- The amendments also represent the hope in American political and policy circles that the differences on Ukraine can be turned into an opportunity to strengthen the US-India defence partnership
- The robust defence alliance between the US and India, "based in shared democratic ideals," is essential to advance US interests in the Indo-Pacific
Three US Congressmen have proposed various amendments to the National Defense Authorization Act (NDAA) that would strengthen defence ties with India, waive sanctions that might be brought about by India acquiring Russian weapons under the Countering America’s Adversaries Through Sanctions Act (CAATSA), strengthen the two countries’ energy cooperation, and work to lessen India’s reliance on Russian military hardware and energy sources in favour of US sources.
The NDAA is the overarching piece of legislation that establishes the organisations in charge of overseeing America’s defence, decides how much money will be allocated to them, especially the Department of Defense (DoD), and establishes the basic guidelines for how that money will be used. The act was overwhelmingly supported by both parties when it was approved by the House Armed Services Committee (HASC) in June. If and when NDAA 2023 is passed, it will allocate more than $800 billion for US national defence.
The revisions pertaining to India have been offered by Congressman Ro Khanna, a HASC member, Andy Barr, a member of the House Foreign Affairs Committee, and Ronnie Jackson, a retired rear admiral and HASC member.
Progressive Indian-American Democrat Khanna of California has praised bilateral cooperation on new technology, emphasised the dangers posed by China’s aggressiveness against India, and asked for an India-specific exemptions under CAATSA. Barr, a Republican from Kentucky, has asked the administration for a report on measures to lessen India’s reliance on Russian energy sources as well as methods to expand collaboration on clean coal technologies and pinpoint advantages for the US in a strengthened energy partnership. Jackson, a Texas Republican, has asked for a report on how the US might assist India’s defence.
The House Committee on Rules received amendments, but this is just the beginning of a protracted legislative process. The committee will meet the following week to decide on a structured amendment process to be presented to the full House; the House will then vote on those amendments; the Senate will then pass its own version of the legislation; the White House will then issue a statement of administrative policy indicating support or opposition for the legislation and specific provisions; and finally, the Senate will vote on the legislation as well.

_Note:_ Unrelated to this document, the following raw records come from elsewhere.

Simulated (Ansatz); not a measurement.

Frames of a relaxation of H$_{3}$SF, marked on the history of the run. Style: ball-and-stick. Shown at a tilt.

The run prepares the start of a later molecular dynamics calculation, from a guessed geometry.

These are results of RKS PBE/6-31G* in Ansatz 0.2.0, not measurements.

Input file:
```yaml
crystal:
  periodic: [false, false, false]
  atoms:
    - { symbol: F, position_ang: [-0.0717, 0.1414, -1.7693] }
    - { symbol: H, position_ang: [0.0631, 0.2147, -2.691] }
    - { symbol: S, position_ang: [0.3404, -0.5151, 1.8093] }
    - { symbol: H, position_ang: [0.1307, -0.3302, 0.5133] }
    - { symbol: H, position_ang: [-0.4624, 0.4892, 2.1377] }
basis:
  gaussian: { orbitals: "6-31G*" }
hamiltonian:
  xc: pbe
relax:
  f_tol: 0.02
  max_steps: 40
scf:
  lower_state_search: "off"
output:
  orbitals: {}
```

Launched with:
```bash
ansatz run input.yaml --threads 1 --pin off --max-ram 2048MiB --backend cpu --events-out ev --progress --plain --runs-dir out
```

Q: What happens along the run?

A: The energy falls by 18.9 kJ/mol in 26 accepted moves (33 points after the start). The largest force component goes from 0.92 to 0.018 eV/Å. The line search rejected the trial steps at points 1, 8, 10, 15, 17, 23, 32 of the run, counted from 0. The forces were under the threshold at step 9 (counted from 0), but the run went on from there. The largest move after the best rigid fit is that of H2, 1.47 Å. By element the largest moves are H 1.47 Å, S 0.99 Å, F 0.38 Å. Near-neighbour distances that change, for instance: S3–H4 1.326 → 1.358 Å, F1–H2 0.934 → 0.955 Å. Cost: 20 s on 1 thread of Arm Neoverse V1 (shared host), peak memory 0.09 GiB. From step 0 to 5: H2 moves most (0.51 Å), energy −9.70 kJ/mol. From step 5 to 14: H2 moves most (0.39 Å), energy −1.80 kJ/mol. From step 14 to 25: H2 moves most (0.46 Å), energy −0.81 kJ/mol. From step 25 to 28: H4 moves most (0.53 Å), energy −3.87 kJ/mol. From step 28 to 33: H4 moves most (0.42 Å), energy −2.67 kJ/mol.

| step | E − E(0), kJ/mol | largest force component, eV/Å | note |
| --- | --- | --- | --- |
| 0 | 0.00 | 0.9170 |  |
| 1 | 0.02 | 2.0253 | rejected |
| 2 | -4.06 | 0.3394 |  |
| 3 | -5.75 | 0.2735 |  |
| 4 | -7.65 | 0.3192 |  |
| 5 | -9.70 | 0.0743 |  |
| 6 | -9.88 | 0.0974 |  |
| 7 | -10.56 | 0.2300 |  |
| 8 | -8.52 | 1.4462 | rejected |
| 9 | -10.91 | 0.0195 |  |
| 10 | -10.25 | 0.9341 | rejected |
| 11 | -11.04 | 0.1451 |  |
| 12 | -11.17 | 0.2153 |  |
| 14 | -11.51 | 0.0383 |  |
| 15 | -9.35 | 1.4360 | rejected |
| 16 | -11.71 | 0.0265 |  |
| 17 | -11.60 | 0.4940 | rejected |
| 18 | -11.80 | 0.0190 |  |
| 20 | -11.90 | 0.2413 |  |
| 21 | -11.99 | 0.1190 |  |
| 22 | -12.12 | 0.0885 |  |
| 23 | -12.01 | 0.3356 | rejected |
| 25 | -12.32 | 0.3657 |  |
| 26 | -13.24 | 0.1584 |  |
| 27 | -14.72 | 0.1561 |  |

However, some who follow developments on the Hill think that the changes themselves show that there is bipartisan support in Congress for the strategic alliance between the US and India. The substantive defense-related amendments are being seen as a sign that there are powerful political constituencies on the Hill invested in the relationship with India at a time when two resolutions have been introduced in the House expressing concern over India’s human rights record. Both resolutions have little chance of being taken up or passing.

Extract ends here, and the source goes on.